Why I Admire CEOs of Small, Privately Held Companies

All Blog Posts, Vistage Peer Groups / 04.02.2011

Recently I attended a 30th anniversary celebration honoring 3 colleagues from my former company, PDI Ninth House.  Like me, they had spent most of their careers working with Global 1000 firms all over the world.  We shared memories of jet setting around the globe, working with top executives at major companies throughout the US, Asia, Europe, and the Middle East.

People were naturally curious about why, with all of my Global 1000 Company experience, I preferred to work with CEOs of small privately held companies.  The short answer to that question is that I admire their courage and their total commitment to the success of their business and their people.

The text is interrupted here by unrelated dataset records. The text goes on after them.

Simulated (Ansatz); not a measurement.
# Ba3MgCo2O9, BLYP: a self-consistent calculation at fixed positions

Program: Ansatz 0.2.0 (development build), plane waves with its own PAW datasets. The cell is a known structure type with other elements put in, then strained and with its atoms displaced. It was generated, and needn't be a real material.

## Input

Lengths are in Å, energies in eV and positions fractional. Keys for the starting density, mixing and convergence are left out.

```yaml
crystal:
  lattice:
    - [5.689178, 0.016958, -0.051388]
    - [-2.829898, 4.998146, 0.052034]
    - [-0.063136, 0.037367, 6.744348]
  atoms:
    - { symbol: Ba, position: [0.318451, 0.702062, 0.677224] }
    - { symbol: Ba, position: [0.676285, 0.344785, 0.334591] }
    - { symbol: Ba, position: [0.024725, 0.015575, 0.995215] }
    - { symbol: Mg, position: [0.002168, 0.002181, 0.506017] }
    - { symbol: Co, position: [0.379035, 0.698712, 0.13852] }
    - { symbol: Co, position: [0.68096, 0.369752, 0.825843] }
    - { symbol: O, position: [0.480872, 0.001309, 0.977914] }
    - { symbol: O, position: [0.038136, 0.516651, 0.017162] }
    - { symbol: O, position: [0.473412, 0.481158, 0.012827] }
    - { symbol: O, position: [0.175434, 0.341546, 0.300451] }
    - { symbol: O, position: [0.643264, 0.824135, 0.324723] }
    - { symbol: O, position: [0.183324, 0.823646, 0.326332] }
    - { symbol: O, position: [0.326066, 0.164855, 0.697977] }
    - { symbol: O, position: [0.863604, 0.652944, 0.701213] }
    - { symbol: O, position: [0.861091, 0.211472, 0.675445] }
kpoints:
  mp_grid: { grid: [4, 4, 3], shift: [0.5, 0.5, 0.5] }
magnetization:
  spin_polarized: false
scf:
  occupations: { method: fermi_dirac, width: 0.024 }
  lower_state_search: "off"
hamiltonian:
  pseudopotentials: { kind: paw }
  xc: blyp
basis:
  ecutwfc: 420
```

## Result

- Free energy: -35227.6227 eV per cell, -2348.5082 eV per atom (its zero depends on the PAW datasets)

Jay Goltz expands upon this point in a New York Times article entitled “There are Two Kinds of CEOs” that appeared February 2, 2011.  The article features a conversation between the writer and Rafael Pastor, the chairman and chief executive of Vistage, a leading organization of chief executives.  They agreed that one of the biggest differences between CEOs of big public companies and CEOs who run small privately held companies is how connected the CEO is to the success of the business.  While CEOs of both types of companies have significant upside consequences, the consequences of a business downturn are far more severe for the small private company CEO. 

As Jay Goltz explains:

“When things get tough, instead of getting multimillion-dollar payouts to quit, many small-company C.E.O.’s are compelled to put even more money into the business. Mr. Pastor of Vistage recently polled the organization’s members on this question: “During this economic downturn, did you at any time pledge personal assets or invest personal money into your company to help weather the storm?” Forty-six percent said yes.

To many, betting the house may seem an insane risk to take. And maybe it is. But if small-business owners weren’t willing to take that risk, there would be far fewer small businesses in America. You see, many entrepreneurs are what I would call “all in”: all of their money, most of their time, and most of their ego and self worth and pride are involved. Sometimes they put too much in, at the expense of their families and general well-being.

But the fact is that when small company chief executives fail, they often face dire consequences. And that’s an aspect of business ownership that is rarely noted in the glamorized view of entrepreneurship that we frequently see portrayed. Nor is it fully understood by public officials who always seem eager to have small businesses borrow more aggressively and hire more aggressively.”